Ramsay sees the benefits of improved indoor air quality and energy-efficient cooling, while the inspector is apparently concerned that the fans would depressurize the house and possibly lead to backdrafting of combustion appliances.

Originally, the inspector was prepared to require a 1:1 makeup air system, which would not only be expensive but also defeat the purpose of the fans, Ramsay says. The inspector backed off that original request as long as Ramsay could guarantee that a sufficient number of windows would be open while the fan was running. More recently, the inspector says he wants an engineer to guarantee there would be enough passive makeup air for the system.

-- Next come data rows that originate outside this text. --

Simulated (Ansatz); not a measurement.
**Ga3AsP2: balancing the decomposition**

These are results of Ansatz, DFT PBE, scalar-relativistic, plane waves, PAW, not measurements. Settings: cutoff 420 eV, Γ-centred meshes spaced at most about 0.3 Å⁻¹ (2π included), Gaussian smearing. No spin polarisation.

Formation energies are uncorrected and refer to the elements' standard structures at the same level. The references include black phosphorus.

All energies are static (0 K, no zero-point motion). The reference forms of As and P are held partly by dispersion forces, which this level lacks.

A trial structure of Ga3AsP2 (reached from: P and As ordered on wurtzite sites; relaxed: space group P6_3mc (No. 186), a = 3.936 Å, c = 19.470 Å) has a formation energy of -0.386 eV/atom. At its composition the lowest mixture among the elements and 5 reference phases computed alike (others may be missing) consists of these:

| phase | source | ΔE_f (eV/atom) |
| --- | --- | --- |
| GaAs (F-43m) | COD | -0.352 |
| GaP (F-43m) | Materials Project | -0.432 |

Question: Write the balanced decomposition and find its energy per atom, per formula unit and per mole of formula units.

“Is a whole-house fan beneficial?” Ramsay asks. “To me this is a very easy ‘yes.’ On some days we can get enough air through our house with natural breeze, but many days there is either not enough breeze or it is coming from the wrong direction.

“A whole-house fan creates the breeze and with windows open provides fresh air, reduces or eliminates VOCs and CO2, and cools the house for a lot [less] energy and dollars than running the AC,” he adds. “Am I nuts?”

Further, Ramsay wonders whether a whole-house fan could be considered dangerous. He says he found one instance in which a whole-house fan had been linked to a death; the victim was a high school student who turned on a fan after smoking marijuana but didn’t open any windows.

Are any of these concerns well-founded? That’s where we start this Q&A Spotlight.

Whole-house fans are great

“What’s not to like?” asks Zephyr7. “I love whole-house fans,” he writes.  “They work great to quickly cool a house off at night. They work great to bring in fresh, clean air, and they’re cheap to operate. In northern areas, whole-house fans can often replace air conditioning during the spring and fall.”

The only potential for danger that Zephyr7 can imagine would come from the spinning fan blades themselves. As long as Ramsay keeps his hands away from the blades, Zephyr7 isn’t aware of any safety concerns. Based on his own professional experience, Zephyr7 suggests that as long as an open window is at least as big as the area of the fans, air pressure inside the house won’t be an issue.

“It sounds like your inspector is going a bit overboard with your fan project,” he says, adding that it wouldn’t be very difficult to add a sensor that would prevent the fan from operating unless a certain number of windows were open.

“I can’t see why your inspector would be trying to require anything more complicated,” he says.

Use common sense in hot, humid weather

To Dana Dorsett, the efficiency of nighttime ventilation with a whole-house fan depends on how it’s used. When outside humidity is high, a fan may bring in moisture from the outside and increase latent cooling loads. But most people can figure that out by how the air feels, he adds.

“Nighttime ventilation schemes can be very efficient in drier climates like the West Coast states,” he says, “but just make it clammy indoors in much of the Eastern states, deriving a higher indoor relative humidity than using a modest amount of air conditioning.”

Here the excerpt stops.